Question

How do you classify $4{{x}^{2}}+9{{y}^{2}}=36$?

Answer 1

Hint: To solve this question we need to know the general equation of an ellipse which is $\dfrac{{{\left( x-h \right)}^{2}}}{{{a}^{2}}}+\dfrac{{{\left( y-k \right)}^{2}}}{{{b}^{2}}}=1$. To convert the given equation into its general form, it is important to divide the equation by 36 and solve further to get the desired result. Then, we will use $4={{2}^{2}},9={{3}^{2}}$ in the solution.

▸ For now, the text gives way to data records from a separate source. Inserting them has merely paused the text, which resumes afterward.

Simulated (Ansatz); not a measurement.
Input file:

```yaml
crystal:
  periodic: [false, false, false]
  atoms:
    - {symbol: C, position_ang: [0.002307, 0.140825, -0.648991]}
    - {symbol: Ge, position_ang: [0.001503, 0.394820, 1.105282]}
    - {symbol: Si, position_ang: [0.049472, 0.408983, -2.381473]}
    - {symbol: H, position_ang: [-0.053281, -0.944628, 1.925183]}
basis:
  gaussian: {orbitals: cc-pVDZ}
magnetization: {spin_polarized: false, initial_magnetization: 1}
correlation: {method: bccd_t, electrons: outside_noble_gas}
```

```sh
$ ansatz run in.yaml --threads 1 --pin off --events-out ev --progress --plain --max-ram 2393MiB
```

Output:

Complete step by step solution:
Any kind of an oval shaped like structure is what we call an ellipse. To know how the given equation forms an ellipse, we are going to simplify it.
For this we will consider $4{{x}^{2}}+9{{y}^{2}}=36$. At this step we will divide the whole equation by 36. Therefore, we get
$\begin{align}
  & 4{{x}^{2}}+9{{y}^{2}}=36 \\
 & \Rightarrow \dfrac{4{{x}^{2}}}{36}+\dfrac{9{{y}^{2}}}{36}=1 \\
 & \Rightarrow \dfrac{{{x}^{2}}}{9}+\dfrac{{{y}^{2}}}{4}=1 \\
 & \Rightarrow \dfrac{{{x}^{2}}}{{{3}^{2}}}+\dfrac{{{y}^{2}}}{{{2}^{2}}}=1\,\,\left[ \because 4={{2}^{2}},9={{3}^{2}} \right] \\
\end{align}$
We can also write the equation $\dfrac{{{x}^{2}}}{{{3}^{2}}}+\dfrac{{{y}^{2}}}{{{2}^{2}}}=1$ as $\dfrac{{{\left( x-0 \right)}^{2}}}{{{3}^{2}}}+\dfrac{{{\left( y-0 \right)}^{2}}}{{{2}^{2}}}=1$ which is the actual general form of an ellipse, $\dfrac{{{\left( x-h \right)}^{2}}}{{{a}^{2}}}+\dfrac{{{\left( y-k \right)}^{2}}}{{{b}^{2}}}=1$. This is why the given equation is classified as an ellipse. Now, we will draw its figure for surety. This ellipse will take an area of 3 units of x-axis and 2 units of y-axis. Therefore, we get the following figure of it.
 

Hence, the equation $4{{x}^{2}}+9{{y}^{2}}=36$ has a classification of an ellipse only.

Note: We could have used the help of substitution in which we can substitute the values of x and get the values of y. For example, take x = 0 which gives,
\[\begin{align}
  & 4{{\left( 0 \right)}^{2}}+9{{y}^{2}}=36 \\
 & \Rightarrow 9{{y}^{2}}=36 \\
 & \Rightarrow {{y}^{2}}=4 \\
 & \Rightarrow y= \pm 2 \\
\end{align}\]
This gives the points as (0, 2) and (0, -2). Similarly, we can collect points and plot them on the graph. After doing so we will be able to figure out the correct figure of the given equation and classify it accordingly. The best way to simplify such an equation is to divide it with a constant term in it. For example, we have divided the equation $4{{x}^{2}}+9{{y}^{2}}=36$ by 36. Out of a and b, the one with the greater length or unit will be considered as the major axis.